Contributed by Jonathon Hoag
Timing may not be everything when it comes to employment retaliation claims, but it is a critical factor. An employee who can show adverse employment action taken on the heels of engaging in some type of protected activity (e.g. complaining to the EEOC) is in prime position to assert the employer unlawfully retaliated. A fundamental step to proving retaliation is to show the employer was aware of the protected activity at the time of the adverse employment decision. Naturally, an employer that is unaware of protected activity cannot retaliate against an employer for engaging in protected activity.
In a recent 7th Circuit retaliation case, the employer asserted it could not have retaliated against the employee for filing a charge with the EEOC because it made the decision to terminate the employee prior to getting notice of the EEOC charge of discrimination. The district court agreed and granted summary judgment in favor of the employer and dismissed the lawsuit. The 7th Circuit disagreed and revived the employee’s claims – primarily because the employer did not have any documentation to show the decision was made to terminate the employee prior to learning about the EEOC charge.
The employee worked within a housing shelter and had been warned on numerous occasions about mistreating and threatening residents. The employer asserted that after it issued yet another warning to the employee, the employee accused coworkers and members of the board of lying to try to get him fired. The employer further asserted that the executive director and the board president met and decided to terminate the employee – 5 days before learning of the EEOC charge. However, the employer did not actually carry out the termination until the day after it received the EEOC charge.
The 7th Circuit pointed out the obvious – terminating the employee the day after it learned he filed an EEOC charge was suspicious timing. There were other factors that prompted the 7th Circuit to revive this case and give the employee his day in court, but the factor the 7th Circuit stressed most was that there was no documentation of the meeting in which it was decided to terminate the employee (which the employer claimed took place before notice of an EEOC charge). Had there been some form of authentic documentation to show the decision was made to terminate the employee 5 days before a copy of the EEOC charge was delivered to the employer, it might have alleviated the court’s concerns about the accuracy of the employer’s story.
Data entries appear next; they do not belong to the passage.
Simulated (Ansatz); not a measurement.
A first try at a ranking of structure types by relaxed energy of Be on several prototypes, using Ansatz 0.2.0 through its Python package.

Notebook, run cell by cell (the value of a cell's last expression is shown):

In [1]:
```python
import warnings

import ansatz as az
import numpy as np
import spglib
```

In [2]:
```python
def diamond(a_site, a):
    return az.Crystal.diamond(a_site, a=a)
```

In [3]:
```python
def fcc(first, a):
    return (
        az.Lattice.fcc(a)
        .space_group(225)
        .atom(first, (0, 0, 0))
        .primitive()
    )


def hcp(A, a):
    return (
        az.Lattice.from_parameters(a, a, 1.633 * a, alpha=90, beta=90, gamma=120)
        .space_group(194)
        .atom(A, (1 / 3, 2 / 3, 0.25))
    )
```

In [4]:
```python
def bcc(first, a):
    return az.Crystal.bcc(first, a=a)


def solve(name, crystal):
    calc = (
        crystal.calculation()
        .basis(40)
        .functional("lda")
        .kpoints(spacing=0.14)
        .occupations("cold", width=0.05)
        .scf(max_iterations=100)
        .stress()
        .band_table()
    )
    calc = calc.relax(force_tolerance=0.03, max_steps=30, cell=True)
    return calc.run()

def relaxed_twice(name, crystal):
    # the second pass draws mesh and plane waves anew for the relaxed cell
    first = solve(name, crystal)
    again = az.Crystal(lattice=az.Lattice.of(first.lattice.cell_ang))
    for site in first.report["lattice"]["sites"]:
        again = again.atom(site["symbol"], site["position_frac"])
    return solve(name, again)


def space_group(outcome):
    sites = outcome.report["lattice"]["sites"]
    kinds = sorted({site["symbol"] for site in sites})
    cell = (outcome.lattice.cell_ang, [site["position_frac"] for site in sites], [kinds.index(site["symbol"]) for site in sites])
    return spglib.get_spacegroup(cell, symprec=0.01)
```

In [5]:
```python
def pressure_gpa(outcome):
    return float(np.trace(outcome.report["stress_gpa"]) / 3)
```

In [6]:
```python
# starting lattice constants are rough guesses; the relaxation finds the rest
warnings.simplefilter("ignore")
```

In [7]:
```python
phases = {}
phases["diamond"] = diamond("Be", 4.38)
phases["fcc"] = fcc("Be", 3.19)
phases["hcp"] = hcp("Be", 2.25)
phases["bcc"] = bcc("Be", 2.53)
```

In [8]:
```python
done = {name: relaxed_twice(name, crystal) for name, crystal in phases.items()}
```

Retaliation claims now top the list as the most prevalent type of claim filed with the EEOC. The fact an employee engages in protected activity does not shield that employee from legitimate adverse employment action, but employers do have to be prepared to “prove” there was not a causal connection between the protected activity and adverse action. Detailed documentation of employment decisions is a must to break the causal connection – and ideally will show the employment decision was made by persons or at a time in which knowledge of the protected activity was unknown…the absolute best defense to a retaliation claim.